A stone obelisk reaches up into the sky in City Cemetery, a weathered marker of the last spot an elderly couple would share together in South Bend’s oldest final resting place. The cemetery was built on land donated by Lathrop Taylor in 1832, making it only a year younger than the city itself. Lathrop himself is buried there, along with Schuyler Colfax, family members of the Studebakers and Powells, and soldiers from the Revolutionary War. But the originally unassuming grave now marked by a pointed stone monument and brass placard is the final resting place of couple Mary & James McKinley, grandparents to former president William McKinley and early settlers to the South Bend region.
Their meandering journey in 1844 took them 311 miles from the town of Lisbon, Ohio, all the way to South Bend’s western edge where they rented acreage and built a homestead. “No one knew for where they were bound nor their purpose in coming,” wrote reporter Lewis in 1921, “Perhaps they themselves had no particular destination in view…Perhaps, then, the love of the wanderlust was their sole reason for coming west” (South Bend News-Times). Already getting on in age at the time of their grand voyage across the midwest, Mary & James made South Bend their home for only a handful of years before both were overcome with typhoid fever. Their tragic love story ends in that home they built together on the edge of town. Mary fell ill first, and James shortly after. For three weeks they were at each other’s sides, constant companions, but on that late summer day, August 20th, 1847, within hours of each other they both faded peacefully from waking life, on their 43rd wedding anniversary.

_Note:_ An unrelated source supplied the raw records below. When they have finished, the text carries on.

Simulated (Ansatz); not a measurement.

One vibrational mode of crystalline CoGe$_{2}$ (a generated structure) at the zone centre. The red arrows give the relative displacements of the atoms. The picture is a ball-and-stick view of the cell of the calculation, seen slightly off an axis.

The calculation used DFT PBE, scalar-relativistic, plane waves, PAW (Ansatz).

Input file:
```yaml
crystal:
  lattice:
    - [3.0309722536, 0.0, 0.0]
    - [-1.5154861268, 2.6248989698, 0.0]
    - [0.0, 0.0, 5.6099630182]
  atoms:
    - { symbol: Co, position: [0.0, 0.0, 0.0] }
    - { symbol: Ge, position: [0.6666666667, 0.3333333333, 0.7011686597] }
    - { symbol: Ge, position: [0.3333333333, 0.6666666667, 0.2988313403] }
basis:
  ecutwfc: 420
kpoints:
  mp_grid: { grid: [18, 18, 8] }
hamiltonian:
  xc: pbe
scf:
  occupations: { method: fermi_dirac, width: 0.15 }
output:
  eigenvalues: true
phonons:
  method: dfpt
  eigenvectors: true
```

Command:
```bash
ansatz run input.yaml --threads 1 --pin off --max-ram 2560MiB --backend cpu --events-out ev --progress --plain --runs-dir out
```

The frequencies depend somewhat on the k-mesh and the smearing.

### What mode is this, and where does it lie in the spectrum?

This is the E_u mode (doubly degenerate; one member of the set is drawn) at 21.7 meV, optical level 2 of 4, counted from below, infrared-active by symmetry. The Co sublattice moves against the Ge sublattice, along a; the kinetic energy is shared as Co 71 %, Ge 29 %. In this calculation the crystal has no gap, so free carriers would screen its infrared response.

The couple made their mark on the town of South Bend in their own quiet way, leaving behind a “saddened village” at the news of their passing. They were laid to rest side-by-side, as together in the afterlife as they were in their journeys through life and across the wild terrains of the early midwestern frontier. The memorial obelisk can be spotted among other ancient headstones in the cemetery, some speculating that its construction was the first presidential act of William McKinley as a way to honor his grandparents. The monument still stands, a testament to the long, storied life Mary & James shared together and to the hope that love can carry on long after we are laid to rest.


References
City of South Bend Venues Parks & Arts. (2025). City Cemetery. SBPVA.
Schuyler Colfax Chapter Daughters of the American Revolution. (1927). Historic background of South Bend and St. Joseph County in Northern Indiana. Schuyler Colfax Chapter Daughters of the American Revolution, South Bend, Indiana.
Lewis, G. (1921, Oct. 2). McKinley’s grandparents early settlers in St. Joseph County; both died on same day, their wedding anniversary; bodies lie in City Cemetery. South Bend News-Times.
Grave of McKinley’s grand parents in South Bend. (1901, Sep. 14). South Bend News-Times.
Cahill, A. (1935, Aug. 11). May beautify City Cemetery with WPA aid. South Bend News-Times.